Original URL: https://www.theregister.co.uk/2010/06/16/data_dung/
Managing the dung heaps of data
Time to rationalise?
Lab The question “What about the 'I' in 'IT'?” serves as an equally good reminder of the point of the ‘T’. But while information allegedly exists to support the business, from the information technology perspective it sometimes seems almost a by-product of all the communications we want to do, all the applications we want to run.
Looking at all the disparate pools of information we end up with, it begs the question of whether we’ve got it backwards. We talk in terms of relational databases, spreadsheets, analytical systems, enterprise content management, email, file stores and so on, without necessarily linking them back to the business. As a result islands of data exist across the organisation, each running on their own hardware and, for larger companies, each managed by a different set of people.

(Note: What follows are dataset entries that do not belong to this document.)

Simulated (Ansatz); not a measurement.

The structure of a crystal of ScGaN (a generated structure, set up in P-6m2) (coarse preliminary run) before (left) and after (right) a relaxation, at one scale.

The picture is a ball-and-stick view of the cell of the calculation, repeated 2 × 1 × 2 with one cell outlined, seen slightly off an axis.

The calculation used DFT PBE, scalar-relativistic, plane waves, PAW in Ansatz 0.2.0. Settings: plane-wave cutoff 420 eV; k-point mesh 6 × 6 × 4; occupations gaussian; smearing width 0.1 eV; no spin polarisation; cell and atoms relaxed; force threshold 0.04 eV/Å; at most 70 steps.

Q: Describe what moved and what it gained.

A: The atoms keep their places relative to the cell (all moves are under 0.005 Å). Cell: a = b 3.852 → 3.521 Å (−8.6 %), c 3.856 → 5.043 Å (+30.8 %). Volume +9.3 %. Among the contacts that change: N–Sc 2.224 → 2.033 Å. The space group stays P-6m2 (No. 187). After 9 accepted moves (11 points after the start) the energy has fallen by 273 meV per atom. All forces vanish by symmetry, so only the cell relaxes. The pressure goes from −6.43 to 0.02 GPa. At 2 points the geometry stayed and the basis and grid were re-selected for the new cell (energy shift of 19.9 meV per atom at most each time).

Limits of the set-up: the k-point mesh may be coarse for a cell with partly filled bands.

It may feel like all such capabilities have been around forever. The fact is, of course, that these are merely the repositories that organisations settled upon at various points in IT’s history. Data management can be complex, so by necessity each store has fostered a set of skills and best practices, reinforcing the idea that each repository type is “the way things should be”. Over time as well, the people managing each can become understandably protective of their domains.
Meanwhile, business needs and change events roll on. From the IT department’s perspective, technology is a project-by-project thing, with new requirements and end-of-life events driving deployment initiatives. At the same time, other functions are not alien to deploying IT systems of their own – sales organisations deploying Blackberry Enterprise Servers, for example, or indeed tech-savvy managers knocking up an Access database at the weekend, which ends up still in use three years later.
No wonder then that we see database sprawl, fragmentation of data sources, proliferation of repositories and so on, each of which can impede the business from exploiting data more effectively. From the end-user perspective, this is manifested in the difficulty of actually being able to find the right information. We’ve been researching this area for several years now, and every time we do, “finding stuff” comes top of the list of data-related issues.
Both business users and IT people live with such consequences with a certain grumbling acceptance – we all do – that is, until the situation becomes untenable. Such factors include when things stop working completely, or - equally likely - when external factors come into play, such as a new set of regulations to be addressed (PCI, anyone?) or some strategic rationalisation initiative to sort things out.
One thing’s clear: while it is possible to improve the way things are, it is a pointless to start off expecting to deal with everything at once. Rationalisation of data sources, applications or both sounds great in principle, but near-impossible in practice due to the sheer scale of the job.
An important step, therefore, is to decide what it is worth spending the time on rationalising, consolidating or migrating. This is largely a case of mapping the business value of specific repositories, or the applications that use them, against the amount of effort actually required to maintain them. A legacy database, for example, may be mission critical, minding its own business and presenting little operational overhead. Here, the fundamental IT law of “if it ain’t broke, don’t fix it” applies. But equally, low-value data sources (perhaps containing information relating to products that no longer exist) might be ripe for decommissioning, however recently they were rolled out.
Data rationalisation exercises are never to be undertaken lightly, despite what vendors might say about how good their migration tools or middleware products might be. It is worth keeping the following points in mind during any such effort:
- It is as much about dependencies as data – between users, applications and repositories, physical and logical. Ignore these at your peril!
- Context is king – data entries by themselves may make little sense, and the value may lie across multiple data sources that need to be considered together.
- Don’t attempt to boil the ocean. While this is common sense, prioritisation exercises can unravel over time to avoid scope creep.
- Plan to fail – or at least be sure that you know what to do if something goes wrong. Allow sufficient time for testing, and build in fall-back paths wherever possible. There are no absolutes, particularly not in rationalisation and consolidation. While data sources may have accumulated in a haphazard fashion, approaches to resolving them should be anything but. Perhaps one day we’ll arrive at a point where some kind of master-repository exists that can take care of itself. Until then however, it will largely be a question of managing the fallout. ®